W04 Reflection — Measuring a Life That Actually Matters

 

W04 Reflection — Measuring a Life That Actually Matters

This week’s materials reframed “success” from a scoreboard to a compass. Clayton Christensen’s question—how will you measure your life?—landed hardest on two ideas: resource allocation and the “marginal-cost” mistake. I recognized myself in his warning that high achievers unconsciously invest time where feedback is fast (work) and underinvest where payoffs are slow (family, character). I also felt called out by “just this once” thinking; compromise is rarely a one-time event—habits calcify around it.

Tom Kelley’s retelling of Jim Collins’ three circles (what I’m good at, what I’m born to do, what people will pay for) added a practical lens. I’ve been competent in many things, but “born to do” shows up when I’m designing learning experiences, building with founders, and serving families. The fourth box—who I do it with—matters as much as the circles. I’d rather build slower with trustworthy people than sprint with misaligned partners.

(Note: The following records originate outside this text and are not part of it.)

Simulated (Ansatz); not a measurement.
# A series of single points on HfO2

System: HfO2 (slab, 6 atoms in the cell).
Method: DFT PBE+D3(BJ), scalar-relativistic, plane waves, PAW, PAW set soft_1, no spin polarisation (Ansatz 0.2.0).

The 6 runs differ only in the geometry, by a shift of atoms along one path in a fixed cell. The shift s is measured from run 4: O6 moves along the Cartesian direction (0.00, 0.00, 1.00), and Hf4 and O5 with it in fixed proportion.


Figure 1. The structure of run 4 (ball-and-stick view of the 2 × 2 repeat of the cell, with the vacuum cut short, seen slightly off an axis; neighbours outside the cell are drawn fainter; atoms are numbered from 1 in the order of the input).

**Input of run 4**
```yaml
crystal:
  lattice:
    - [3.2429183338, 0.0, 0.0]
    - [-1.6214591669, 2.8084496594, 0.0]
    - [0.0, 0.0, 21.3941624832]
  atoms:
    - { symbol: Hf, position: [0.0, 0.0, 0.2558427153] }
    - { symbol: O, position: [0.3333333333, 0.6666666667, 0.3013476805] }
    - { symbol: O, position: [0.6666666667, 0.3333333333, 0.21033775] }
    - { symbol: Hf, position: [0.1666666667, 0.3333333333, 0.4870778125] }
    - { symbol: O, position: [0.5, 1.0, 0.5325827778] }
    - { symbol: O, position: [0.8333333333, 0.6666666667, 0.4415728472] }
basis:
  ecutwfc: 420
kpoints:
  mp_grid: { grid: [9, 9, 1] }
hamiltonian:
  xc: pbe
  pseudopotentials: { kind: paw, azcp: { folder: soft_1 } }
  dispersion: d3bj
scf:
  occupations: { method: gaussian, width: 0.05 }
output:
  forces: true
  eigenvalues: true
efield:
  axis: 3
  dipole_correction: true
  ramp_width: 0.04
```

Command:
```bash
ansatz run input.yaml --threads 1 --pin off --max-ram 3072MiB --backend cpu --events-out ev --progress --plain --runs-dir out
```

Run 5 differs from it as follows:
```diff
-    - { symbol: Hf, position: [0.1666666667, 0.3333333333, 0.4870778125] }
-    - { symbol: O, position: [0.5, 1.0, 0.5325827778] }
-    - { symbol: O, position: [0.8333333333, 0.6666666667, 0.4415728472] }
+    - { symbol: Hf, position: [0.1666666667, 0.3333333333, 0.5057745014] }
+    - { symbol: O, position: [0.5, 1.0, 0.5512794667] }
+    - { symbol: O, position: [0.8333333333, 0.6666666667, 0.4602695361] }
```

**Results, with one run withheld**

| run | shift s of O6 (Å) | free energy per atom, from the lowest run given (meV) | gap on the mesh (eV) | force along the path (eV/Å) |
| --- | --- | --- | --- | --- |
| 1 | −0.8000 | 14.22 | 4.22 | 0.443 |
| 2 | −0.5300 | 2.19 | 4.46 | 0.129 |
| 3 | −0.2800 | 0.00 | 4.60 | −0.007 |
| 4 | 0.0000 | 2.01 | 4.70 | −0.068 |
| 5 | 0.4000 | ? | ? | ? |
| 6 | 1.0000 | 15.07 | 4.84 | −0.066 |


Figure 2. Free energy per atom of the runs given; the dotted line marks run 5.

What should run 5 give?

Jeff Hawkins’ point that effectiveness comes from better decisions, not longer days, dovetailed with Elder Wirthlin’s “little things.” Minutes are moral choices. Smiles, small courtesies, and micro-acts of service are shockingly high leverage. That theme connected with Jim Ritchie’s “tri-quation” (self-esteem = productivity = event control), the Productivity Pyramid, and a personal constitution. If my governing values aren’t explicit, my calendar will draft one for me.

What I’m taking forward:

  • A personal yardstick. I’ll measure weeks by integrity kept, people lifted, and time invested in family, not by inbox zero.

  • Reallocating time. Two protected family blocks and one weekly act of quiet service. If something must slip, it won’t be those.

  • Decision guardrails. Write a one-page constitution (“I am…” statements), then check daily tasks against it. If a task doesn’t ladder up to a short-term goal and governing value, it’s noise.

  • Career design. For my projects (the eco-retreat, preventive health pilot, and Portuguese micro-learning), I’ll validate them against the three circles and “who.” If the team fit or ethics are off, it’s a no—even if the opportunity looks shiny.

I’m looking forward to testing this in small, ordinary minutes. If I can consistently choose the right “little things,” the big outcomes will take care of themselves.